Megatrends in the automotive industry are posing new challenges for the materials used, yet at the same time opening up new opportunities. Electromobility and autonomous driving are set to revolutionize cars and put established vehicle concepts to the test.
|Future mobility is set to revolutionize the interior of vehicles, and beyond.|
Automobile trends, such as reduced emissions, electrification and automated driving, will only become a reality with constant innovation. Modern vehicles already rely heavily on material solutions from the plastics industry; however, in the future, chemistry will play an even greater role, making a significant contribution to solving tomorrow’s mobility challenges.
The speed at which the industry is able to optimize the performance, weight, safety and above all the efficiency of electric drive trains will be a crucial factor in the success of electromobility. Flame-retardant plastics are indispensable in enabling savings to be made in terms of the weight and installation space required for high-voltage components. Special polyamide (PA) and polybutylene terephthalate (PBT) grades from BASF can be used as halogen-free, flame-retardant materials to give high-voltage components both inside and outside of the vehicle the exact properties required. These engineering plastics meet the highest requirements in flame retardance, color stability, mechanics, and electric insulation.
At the same time, the intrinsic insulating properties add to the safety in the vehicle. BASF has a portfolio of various PA 6 and 66 grades available to ensure dependable microelectronics in control equipment and sensors that help prevent electric corrosion damage to circuits. The various Ultramid EQ grades (EQ: electronic quality) that BASF has been marketing for years are extremely pure and contain almost no electrically active or corrosive substances, such as halides. Furthermore, this material also has excellent heat aging resistance properties.
Today’s electronic drive systems are still primarily part of the metals industry. Top date, manufacturers of electronic motors and power electronic components have been using housing made of steel or die-cast aluminum. As many of the components are now actively cooled, meaning that heat no longer needs to be dissipated via the housing, plastic solutions are now a possibility for lightweight construction, for example flame-retardant Ultramid grades A3U42G6 and B3U50G6.
Housings that contain high-voltage electric components must be electrically shielded to prevent compromising the surrounding area. Metal coatings on the plastic housing parts are one of the possible solutions that BASF is pursuing. Coating in this way can provide good shielding of the magnetic field. In addition, engineering plastics offer the advantage of integrating additional functions into the component. In prototype pre-series projects with customers, it has already been able to show that plastic housings manufactured using this process are lighter and more economical than comparable die-cast aluminum housings.

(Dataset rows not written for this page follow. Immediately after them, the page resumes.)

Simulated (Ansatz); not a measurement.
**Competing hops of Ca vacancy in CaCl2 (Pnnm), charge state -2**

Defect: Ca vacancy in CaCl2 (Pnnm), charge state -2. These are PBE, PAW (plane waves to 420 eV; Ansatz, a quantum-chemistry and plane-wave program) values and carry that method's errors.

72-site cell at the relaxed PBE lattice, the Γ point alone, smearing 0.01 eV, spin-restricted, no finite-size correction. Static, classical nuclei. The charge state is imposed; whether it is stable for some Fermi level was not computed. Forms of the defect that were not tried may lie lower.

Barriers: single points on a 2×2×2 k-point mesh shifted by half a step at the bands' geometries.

In addition to electromobility, highly automated driving will also revolutionize tomorrow's vehicles. In driverless vehicles, the interior will become an extended living room. The number of sensors will increase significantly, relieving drivers of many driving tasks. BASF has already made a significant contribution to a number of sensitive electronic sensor technologies with its unique portfolio of hydrolytically resistant PBT grades.
However, the increasing level of automation will also see a range of new sensors, such as radar, lidar, IR, and ultrasonic sensors find their way into our cars. These function not only as lane assistants but also as collision warning systems and distance controllers, and also assist with the emergency brake function – a basic prerequisite for controlling cars completely automatically in the future. Implementing these solutions into large-scale production can only be guaranteed using plastics.
BASF also offers radar-optimized plastics used for radar transmission and absorption that increase the accuracy of the radar sensors, thereby improving the functionality of the automated vehicle with greater cost efficiency.